This notebook reproduces the analysis in ‘When Recommenders Fail’.
There is some blending of dplyr
and data.table
code here. I try to mostly use dplyr, but there are a few places where I do data.table
joins directly.
Let us first load some libraries.
library(plyr)
library(data.table)
library(dplyr)
library(reshape2)
library(ggplot2)
library(ROCR)
library(lazyeval)
The following function samples a vector, returning a vector with of n TRUE
values at the selected items. It makes it easier to sample other data structures.

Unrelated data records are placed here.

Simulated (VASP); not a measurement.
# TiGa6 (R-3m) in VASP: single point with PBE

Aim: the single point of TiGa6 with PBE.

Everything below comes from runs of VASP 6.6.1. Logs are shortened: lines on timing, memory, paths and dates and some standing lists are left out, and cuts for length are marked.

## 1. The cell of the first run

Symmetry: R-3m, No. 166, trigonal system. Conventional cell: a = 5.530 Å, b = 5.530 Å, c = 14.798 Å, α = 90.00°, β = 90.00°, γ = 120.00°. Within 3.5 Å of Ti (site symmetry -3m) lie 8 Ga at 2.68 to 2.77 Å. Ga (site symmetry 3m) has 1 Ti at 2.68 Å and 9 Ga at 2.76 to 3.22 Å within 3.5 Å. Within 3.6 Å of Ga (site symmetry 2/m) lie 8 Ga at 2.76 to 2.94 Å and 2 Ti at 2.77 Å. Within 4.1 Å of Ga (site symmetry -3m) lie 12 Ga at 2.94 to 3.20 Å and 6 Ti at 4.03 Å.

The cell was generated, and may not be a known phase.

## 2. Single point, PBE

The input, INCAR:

sample.true = function(n, l) {
result = vector(length=l)
result[sample(1:l, n)] = TRUE
result
}
Another little function to check if a file is up to date.
file.current = function(dst, src) {
if (!file.exists(dst)) {
FALSE
} else if (!file.exists(src)) {
TRUE
} else {
file.info(dst)$mtime >= file.info(src)$mtime
}
}
We now want to load the results of our LensKit experiment.
fn.cache = "build/predictions.Rdata"
fn.src = "build/individual.csv.gz"
if (file.current(fn.cache, fn.src)) {
message("loading cache file ", fn.cache)
load(fn.cache)
} else {
message("loading src file ", fn.src)
preds.tall = data.table(read.csv(gzfile(fn.src)))
preds.tall = preds.tall[,list(User,Item,Rating,Algorithm,Prediction)]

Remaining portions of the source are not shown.